Whether use openvino in xrt or not.

When this option enable, oneflow will check all operators is supported by openvino or not. Clustering supported operators as subgraph, then runing subgraph by openvino.

Please note that, openvino only support inference mode.

OpenVINO: https://www.intel.com/content/www/us/en/developer/tools/openvino-toolkit/overview.html

It is also necessary to compile the XLA or TensorRT version of oneflow, tutorial: https://github.com/Oneflow-Inc/oneflow/tree/master/oneflow/xrt#readme

For example:

import oneflow as flow

class Graph(flow.nn.Graph):
    def __init__(self):
        super().__init__()
        self.linear = flow.nn.Linear(3, 8, False)
        self.config.enable_openvino(True) # Use openvino in xrt.
    def build(self, x):
        return self.linear(x)

graph = Graph()
Parameters

value (bool, optional) – The default vaule is True.

enable_cudnn_conv_heuristic_search_algo(mode: bool = True)

Whether enable cudnn conv operatioin to use heuristic search algorithm.

For example:

import oneflow as flow

class Graph(flow.nn.Graph):
    def __init__(self):
        super().__init__()
        self.m = flow.nn.Conv2d(16, 32, (3, 5), stride=(2, 1), padding=(4, 2), dilation=(3, 1))
        # Do not enable the cudnn conv operation to use the heuristic search algorithm.
        self.config.enable_cudnn_conv_heuristic_search_algo(False)
    def build(self, x):
        return self.m(x)

graph = Graph()
Parameters

mode (bool, optional) – The default vaule is True.

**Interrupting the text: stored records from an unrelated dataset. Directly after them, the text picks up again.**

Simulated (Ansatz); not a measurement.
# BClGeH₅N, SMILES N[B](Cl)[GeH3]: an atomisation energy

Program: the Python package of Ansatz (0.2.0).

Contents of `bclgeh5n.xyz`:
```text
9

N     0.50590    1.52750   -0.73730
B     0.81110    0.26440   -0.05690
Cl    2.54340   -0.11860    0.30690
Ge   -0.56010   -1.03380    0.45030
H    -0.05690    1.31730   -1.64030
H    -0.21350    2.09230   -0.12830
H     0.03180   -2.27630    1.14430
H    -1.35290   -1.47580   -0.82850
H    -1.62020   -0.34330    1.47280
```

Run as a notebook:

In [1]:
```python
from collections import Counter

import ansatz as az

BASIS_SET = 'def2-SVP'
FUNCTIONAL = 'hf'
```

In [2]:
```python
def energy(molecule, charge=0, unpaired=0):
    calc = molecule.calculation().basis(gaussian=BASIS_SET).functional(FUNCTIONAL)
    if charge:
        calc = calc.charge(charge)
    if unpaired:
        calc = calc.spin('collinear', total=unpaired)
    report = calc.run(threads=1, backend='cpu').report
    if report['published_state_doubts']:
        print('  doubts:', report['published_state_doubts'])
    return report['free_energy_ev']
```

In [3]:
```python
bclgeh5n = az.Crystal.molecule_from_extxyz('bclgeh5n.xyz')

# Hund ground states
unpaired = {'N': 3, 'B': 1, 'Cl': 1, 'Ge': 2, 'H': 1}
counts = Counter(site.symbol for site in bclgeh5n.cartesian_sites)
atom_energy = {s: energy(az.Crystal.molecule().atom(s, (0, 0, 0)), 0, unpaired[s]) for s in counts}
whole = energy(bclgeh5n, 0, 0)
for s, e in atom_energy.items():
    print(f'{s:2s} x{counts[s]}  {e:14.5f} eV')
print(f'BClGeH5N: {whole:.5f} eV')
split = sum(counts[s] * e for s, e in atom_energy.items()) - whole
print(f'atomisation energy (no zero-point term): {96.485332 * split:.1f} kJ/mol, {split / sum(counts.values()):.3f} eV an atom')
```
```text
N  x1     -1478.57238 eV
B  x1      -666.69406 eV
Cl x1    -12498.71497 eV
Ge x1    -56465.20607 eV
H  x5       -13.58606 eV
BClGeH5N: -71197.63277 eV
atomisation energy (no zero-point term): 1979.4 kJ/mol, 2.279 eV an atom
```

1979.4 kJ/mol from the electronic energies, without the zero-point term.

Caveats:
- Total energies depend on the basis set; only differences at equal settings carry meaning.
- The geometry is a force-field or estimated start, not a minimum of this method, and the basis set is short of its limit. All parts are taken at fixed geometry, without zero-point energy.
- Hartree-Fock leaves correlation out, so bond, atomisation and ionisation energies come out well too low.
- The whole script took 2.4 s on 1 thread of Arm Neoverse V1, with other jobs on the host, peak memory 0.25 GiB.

class oneflow.nn.graph.block_config.BlockConfig

Configurations on Module Block in nn.Graph.

When an nn.Module is added into an nn.Graph, it is wrapped into a ModuleBlock. You can set or get optimization configs on an nn.Module with it’s ModuleBlock.config.

property stage_id

Set/Get stage id of nn.Module/ModuleBlock in pipeline parallelism.

When calling stage_id(value: int = None), set different module’s stage id to hint the graph preparing right num of buffers in pipeline.

For example:

# m_stage0 and m_stage1 are the two pipeline stages of the network, respectively.
# We can set Stage ID by setting the config.stage_id attribute of Module.
# The Stage ID is numbered starting from 0 and increasing by 1.
self.module_pipeline.m_stage0.config.stage_id = 0
self.module_pipeline.m_stage1.config.stage_id = 1
property activation_checkpointing

Set/Get whether do activation checkpointing in this nn.Module.

For example:

import oneflow as flow

class Graph(flow.nn.Graph):
    def __init__(self):
        super().__init__()
        self.linear1 = flow.nn.Linear(3, 5, False)
        self.linear2 = flow.nn.Linear(5, 8, False)
        self.linear1.config.activation_checkpointing = True
        self.linear2.config.activation_checkpointing = True

    def build(self, x):
        y_pred = self.linear1(x)
        y_pred = self.linear2(y_pred)
        return y_pred

graph = Graph()